Back Bacon

From: Michael O'Brien <>
Date: Thu, 24 Jul 1997 00:32:46 +1000

G'day all,

Back Bacon

Oliver "Back Bacon" Bernuetz writes:

> ----------------------------------------------------------------------------
>"While in Pavis I was told an unforgettable dining experience was to
>visit an establishment quaintly named Thunderbreath Gobblebuts. I
>ventured out to the Elder part of Pavis and dined there. All I have to
>say is that unforgettable does not begin to describe the experience.
>It left me both nauseous and disgusted with myself. I can only hope
>to forget."
>>From Fresser's Gourmet Guide to Glorantha
> ----------------------------------------------------------------------------
>(with apologies to MOB)

No apologies necessary, keep 'em comin'!


Howard Fielding growls:
>Did anyone else watch the Network Premier of "Roar" last night? Not
>perfect but [IMO] a big leap forward. Those Auzzies do it again!

As an Aussie (and even one who works for a television company), I've never heard of this 'un.

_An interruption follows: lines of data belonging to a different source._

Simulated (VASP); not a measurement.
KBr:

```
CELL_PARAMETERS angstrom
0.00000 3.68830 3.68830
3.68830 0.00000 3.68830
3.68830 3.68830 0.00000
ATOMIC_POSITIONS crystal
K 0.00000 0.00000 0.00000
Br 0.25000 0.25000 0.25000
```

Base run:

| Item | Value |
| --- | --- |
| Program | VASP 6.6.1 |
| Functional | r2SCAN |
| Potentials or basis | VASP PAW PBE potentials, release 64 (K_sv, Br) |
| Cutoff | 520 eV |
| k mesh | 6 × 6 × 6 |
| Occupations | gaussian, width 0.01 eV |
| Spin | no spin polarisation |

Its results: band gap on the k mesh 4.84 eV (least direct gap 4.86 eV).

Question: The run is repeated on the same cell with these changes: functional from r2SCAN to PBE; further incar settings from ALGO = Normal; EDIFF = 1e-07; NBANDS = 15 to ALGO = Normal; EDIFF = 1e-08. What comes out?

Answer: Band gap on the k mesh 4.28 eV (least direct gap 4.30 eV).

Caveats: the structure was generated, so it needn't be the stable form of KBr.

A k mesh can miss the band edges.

>I thought that it was [almost] a fairly good representation of
>Orlanthi barbarians...though the Elmal Housecarl would never have
>fallen down drunk on the eve of the wedding!
>Overall pretty good show, despite the fact that they appeared to be
>too Worldly and over-educated!

Ah, is this another Hercules/Xena/Sinbad spin-off? They're actually filmed in *New Zealand* of all places! A lot of otherwise out of work Aussie actors fly over for roles in these shows, and it's quite amusing watching Aussie "ocker" character actors put on crude approximations of Yank accents when they appear.

Cross Dressing

Nigel Phillips asked:

>Some months ago (last Christmas maybe?), I read a wonderfully amusing
>interpretation of the Sun Dome history in Prax, and the reasons for the
>geases against dressing as a woman. (Somash & Teshnos links).

Peter Metcalfe kindly replied:
>>The article can be found in digest volume 3.080. There's also an
>>related article at 3.081 and some effort has gone into combining
>>the two along with a third set of theories. As a result, the sequence
>>of events and details has changed a bit but the connection is still
>>there. I'm given to understand that final theory might be published
>>in Questlines II.

Yep, Peter's right: Jane Williams is writing this up for us. It should be a dandy read!

And now, I'm off to Canada for a week, so I'll see some of you there!



>From the Notes from Nochet files:

>From their oft-used ditch, the brigands thought the lone traveller an easy
target: slouched, hooded against the biting cold, and moving slowly, hesitantly, as if crippled, or at least, infirm.

"Hey old man", cried they, springing from their hide, "why out so late? What would your brats think, to say nothing of your devoted wife?"

Their prey did not answer, but halted, pulling his scarf tightly about his face. With quick movements, he glanced to both sides anxiously, as if looking for a place to flee. But beyond the ditch, so favoured by these reavers, spread flat, listless fields, made bare by the frosts of the Dark Season, unthawed by the sullen Yelm, now low in the sky. Sensing that flight was useless, he stood still, as if estimating his adversaries. In the distance, a crow gave a desultory croak: but for this, all was silent.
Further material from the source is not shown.